C static library wrapped with a binary xcframework and Swift PM

I have a large C++ / CMake code base, complete with a C API. I'm looking to wrap this as a pre-built binary xcframework, and delivered via a Swift package.

I have this working, along with a relatively permissive modules.modulemap file, but only in the case where I have curated the header files carefully to have #include directives pointing to other headers files in a relative manner.

The example modules.modulemap file:

framework module COOLKit {
  umbrella header "COOLKit.h"
  module * { export * }
  export *
}

An example of the Headers folder for this framework looks like the following, called COOLKit:

├── COOLKit.h
└── cool
    ├── additions.h
    ├── cpp.h
    ├── exported
    │   ├── callbacks.h
    │   ├── structs.h
    │   ├── results.h
    │   └── image.h
    └── cool.h

Each header file, if referring to another one, does so relatively, so e.g. structs.h may do the following

#include "../cpp.h"

Ordinarily, though, the original code has all been written in such a way that a common, root include path is specified, and the above should ideally just read

#include "cool/cpp.h"

… but this fails with SwiftPM when it emits the module during build: 'cool/cpp.h' file not found

Specifying paths in terms of the root framework, does work:

#include <COOLKit/cool/cpp.h>

… however I'm keen to avoid this requirement, as changes to includes in the original C++ library would be extensive.

Is there a way forward where I can keep #include statements as is and work from the root of the Headers folder within the framework as the search path to work from?

One approach I've tried is instead of using an umbrella header, declare an umbrella directory instead.

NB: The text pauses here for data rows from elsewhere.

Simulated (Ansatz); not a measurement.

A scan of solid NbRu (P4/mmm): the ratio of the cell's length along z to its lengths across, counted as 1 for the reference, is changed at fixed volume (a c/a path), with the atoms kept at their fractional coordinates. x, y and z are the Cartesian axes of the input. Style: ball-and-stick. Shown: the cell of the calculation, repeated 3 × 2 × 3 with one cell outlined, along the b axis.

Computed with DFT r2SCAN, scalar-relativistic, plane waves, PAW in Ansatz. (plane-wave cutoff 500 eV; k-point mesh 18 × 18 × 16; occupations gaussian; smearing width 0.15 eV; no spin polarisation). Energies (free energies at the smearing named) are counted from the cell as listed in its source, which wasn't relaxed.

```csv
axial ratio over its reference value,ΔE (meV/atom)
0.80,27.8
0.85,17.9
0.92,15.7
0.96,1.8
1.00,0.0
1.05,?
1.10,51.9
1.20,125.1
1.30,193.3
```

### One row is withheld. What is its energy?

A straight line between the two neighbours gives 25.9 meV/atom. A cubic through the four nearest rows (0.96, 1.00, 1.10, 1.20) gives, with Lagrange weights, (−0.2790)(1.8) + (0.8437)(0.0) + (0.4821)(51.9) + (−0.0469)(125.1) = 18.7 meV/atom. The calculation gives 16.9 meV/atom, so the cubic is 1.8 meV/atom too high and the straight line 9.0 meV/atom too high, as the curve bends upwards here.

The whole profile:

Unfortunately, by design, it will harvest all headers and read them as C-headers. This breaks, of course, unless all headers guard with #ifdef __cplusplus around C++ code. This, likewise, is also something I don't want to apply to the original C++ source code.

Until Swift / C++ interoperability lands with Swift 5.9, it seems I'm a little out of luck?

An update:

I opted to use an approach of writing my own header modification tool that would go through the entire file tree and modify header files to work as if written in terms of the original root framework:

#include <COOLKit/path/to/header/file.h>

This works, and isn't too problematic.